Workplace harassment debates coming soon to Nunavut legislature
Anti-harassment workshops not enough, says Iqaluit MLA
When Nunavut MLAs meet in Iqaluit May 31 to begin the summer 2016 sitting of the legislature, they will spend most of that session tackling a serious problem, Iqaluit-Niaqunnguu MLA Pat Angnakak said May 24.
That problem: the Government of Nunavut’s broken process to deal with workplace conflict and allegations of on-the-job harassment, the Iqaluit MLA said.
“The current process doesn’t maintain people’s dignity. People I’ve spoken to feel they’re not listened to. Some continue to throw up out of anxiety before going to work,” Angnakak said.
The GN’s recent efforts to hold anti-harassment workshops for employees don’t go far enough, said Angnakak, from her office in the assembly.
Angnakak pointed out the GN has “a lot of great employees,” but said “clearly there is a problem” with how workplace conflict is dealt with: “Why else are [MLAs] going to discuss it next session?”
Legislators will review a host of the government’s human resource documents during the sitting.
The government has yet to fully admit there is a problem, although Human Resources Minister Keith Peterson, speaking this past February in the legislature, said that the GN would hold anti-harassment workshops for managers.
Those workshops were not a “knee-jerk reaction” to news coverage and pressure from MLAs on the topic but have “been in the works for about a year,” Chris D’Arcy, Peterson’s deputy minister, told Nunatsiaq News May 20.
The workshops, led by the GN’s head of employee relations, Cheryl Ramsay, have so far been delivered to about 170 employees — both managers and non-managers — D’Arcy said.
According to D’Arcy, the workshops will be delivered once a year in each Nunavut region to employees who have not yet received the training.
All other employees will have to sign a document each year saying they understand the GN’s harassment-free policy, said D’Arcy.
But Angnakak said it’s hard to believe the government has been planning these anti-harassment workshops all along, independent of pressure from media and MLAs.
“If this was a process all along, then why didn’t we hear about it all along?” she asked.
“I’m very happy to see the government has started the ball rolling to address the bullying issue,” Angnakak said.
“Training and education is good, it’s a start. But I don’t think the workshops will stop those who are going to bully anyway. And the government isn’t looking at departments where this happens frequently.”
Recently, Angnakak said three employees came into her office in the same week, all of whom said their harassment complaints were not properly dealt with.
Two of those employees were from the same department, and their complaints involved the same supervisor who has had similar complaints made against her when she worked in another department.

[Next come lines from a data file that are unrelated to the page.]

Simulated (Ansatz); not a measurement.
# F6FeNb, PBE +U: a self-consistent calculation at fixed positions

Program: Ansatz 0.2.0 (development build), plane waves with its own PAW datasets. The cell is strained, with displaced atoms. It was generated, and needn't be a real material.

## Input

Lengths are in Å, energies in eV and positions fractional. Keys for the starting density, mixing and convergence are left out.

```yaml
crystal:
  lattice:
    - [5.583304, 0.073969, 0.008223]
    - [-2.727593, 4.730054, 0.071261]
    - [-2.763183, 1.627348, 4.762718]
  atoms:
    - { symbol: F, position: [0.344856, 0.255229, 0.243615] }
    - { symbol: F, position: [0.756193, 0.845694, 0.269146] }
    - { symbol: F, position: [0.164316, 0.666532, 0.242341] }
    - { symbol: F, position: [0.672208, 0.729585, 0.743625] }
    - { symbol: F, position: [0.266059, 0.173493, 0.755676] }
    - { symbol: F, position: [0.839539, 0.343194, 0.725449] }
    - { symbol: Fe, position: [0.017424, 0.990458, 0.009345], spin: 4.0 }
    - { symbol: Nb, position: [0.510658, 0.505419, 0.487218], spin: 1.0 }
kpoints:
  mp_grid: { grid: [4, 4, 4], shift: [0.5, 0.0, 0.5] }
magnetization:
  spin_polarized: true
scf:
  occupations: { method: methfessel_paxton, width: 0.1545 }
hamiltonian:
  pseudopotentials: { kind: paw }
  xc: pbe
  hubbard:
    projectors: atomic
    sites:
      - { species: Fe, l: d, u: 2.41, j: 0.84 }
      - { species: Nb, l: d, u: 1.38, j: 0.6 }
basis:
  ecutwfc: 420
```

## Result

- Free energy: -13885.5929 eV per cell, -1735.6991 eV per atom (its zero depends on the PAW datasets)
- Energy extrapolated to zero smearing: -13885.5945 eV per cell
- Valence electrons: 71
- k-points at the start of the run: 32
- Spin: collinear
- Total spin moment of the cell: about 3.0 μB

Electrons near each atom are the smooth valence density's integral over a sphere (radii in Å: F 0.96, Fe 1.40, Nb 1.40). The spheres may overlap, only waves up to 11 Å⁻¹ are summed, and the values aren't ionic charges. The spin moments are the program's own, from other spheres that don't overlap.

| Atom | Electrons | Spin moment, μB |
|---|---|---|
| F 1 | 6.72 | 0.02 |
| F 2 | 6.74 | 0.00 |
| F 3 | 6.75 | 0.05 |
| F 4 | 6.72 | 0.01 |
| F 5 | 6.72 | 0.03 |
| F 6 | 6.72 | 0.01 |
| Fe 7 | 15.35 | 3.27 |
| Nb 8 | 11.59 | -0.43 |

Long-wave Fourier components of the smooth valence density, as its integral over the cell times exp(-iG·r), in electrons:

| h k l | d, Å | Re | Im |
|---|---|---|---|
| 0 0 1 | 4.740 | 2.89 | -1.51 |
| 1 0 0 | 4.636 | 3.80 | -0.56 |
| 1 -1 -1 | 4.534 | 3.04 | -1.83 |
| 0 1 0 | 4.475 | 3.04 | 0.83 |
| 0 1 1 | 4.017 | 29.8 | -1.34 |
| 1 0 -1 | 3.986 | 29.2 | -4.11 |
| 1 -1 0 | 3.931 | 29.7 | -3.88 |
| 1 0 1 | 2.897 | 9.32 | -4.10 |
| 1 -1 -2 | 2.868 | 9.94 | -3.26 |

“How come there’s no real investigation about departments that have more than a certain number of employees complaining about the same manager?” Angnakak said.
The MLA said the government has described her as being too one-sided, taking the side of the employee over management or government.
But Angnakak denied that, saying the government’s current practice does not investigate both sides of the story fairly.
For example, the anti-harassment seminars should not be delivered by an in-house expert like Ramsay from employee relations, Angnakak suggested.
Some disgruntled employees complain that GN employee relations staff tend to side with their employer — the GN.
“I think the workshops should be developed and delivered from outside the government. It would be better that way, less chance for bias,” she said.
But the government’s current plan is to work within the revised Public Service Act, and not to consider a new or overhauled process to deal with harassment complaints, D’Arcy said.
“We’re enthusiastic about rolling out the workshops. Logistically it’s difficult to hit 4,000 employees across the territory. But the feedback we’ve gotten so far has been positive,” D’Arcy said.